Fanboys can't be seniors
Can you be critical of your favorite tool? Can you see the merit in using alternatives?Time for a hot take:
Fanboys can’t be seniors
What do I mean?
First, what I don’t mean:
I don’t mean you can’t have a favorite tool, language, framework, IDE, tech stack, RDBMS, or whatever. Favorites are fine. In fact, most highly-qualified professionals have favorites, for very legitimate reasons.
What I do mean:
Given that you (probably) have a favorite tool in every one of the above mentioned categories, can you be critical of it? Can you see the merit in using alternatives? Can you respect those who don’t agree with your choice of favorite? What is your least favorite thing about your favorite thing?

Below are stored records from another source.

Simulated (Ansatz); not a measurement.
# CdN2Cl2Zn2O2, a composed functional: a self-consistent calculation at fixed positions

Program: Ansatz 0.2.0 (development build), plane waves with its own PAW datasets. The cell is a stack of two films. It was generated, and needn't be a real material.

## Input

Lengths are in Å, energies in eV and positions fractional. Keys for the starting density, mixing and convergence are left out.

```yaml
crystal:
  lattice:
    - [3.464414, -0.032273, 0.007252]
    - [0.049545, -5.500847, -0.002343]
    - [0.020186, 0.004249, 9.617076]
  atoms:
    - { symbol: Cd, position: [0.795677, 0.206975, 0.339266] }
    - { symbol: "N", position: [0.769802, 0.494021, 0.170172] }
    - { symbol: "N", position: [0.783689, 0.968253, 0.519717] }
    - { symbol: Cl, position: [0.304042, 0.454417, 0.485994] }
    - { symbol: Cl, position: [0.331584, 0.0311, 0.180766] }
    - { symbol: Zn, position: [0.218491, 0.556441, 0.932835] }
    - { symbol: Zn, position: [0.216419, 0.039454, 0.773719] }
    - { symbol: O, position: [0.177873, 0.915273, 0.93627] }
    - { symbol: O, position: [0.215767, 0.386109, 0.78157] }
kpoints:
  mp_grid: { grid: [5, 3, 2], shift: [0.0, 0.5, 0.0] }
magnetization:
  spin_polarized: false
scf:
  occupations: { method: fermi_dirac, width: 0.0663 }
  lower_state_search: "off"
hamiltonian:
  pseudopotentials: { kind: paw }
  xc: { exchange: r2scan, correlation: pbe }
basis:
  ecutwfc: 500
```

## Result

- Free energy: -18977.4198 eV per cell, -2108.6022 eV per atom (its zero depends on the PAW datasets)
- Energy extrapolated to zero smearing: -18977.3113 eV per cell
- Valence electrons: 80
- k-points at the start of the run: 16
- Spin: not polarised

I really like the Go language. For the last several years it has been my go-to language for most programming tasks. But there are things I dislike about it. I often wish some functional programming paradigms were available to me. I dislike many features of the standard library (the default JSON (de)coder must read the entire stream into memory before parsing… WTF?) I could go on-and-on.
So I like Go, yes. But I’m not a Go fanboy, at least as I understand the term.
I don’t like Go to the point of being blind to flaws, or unable to criticize it. I don’t like Go to the exclusion of other languages. I certainly don’t try to belittle people who are more comfortable with some other language.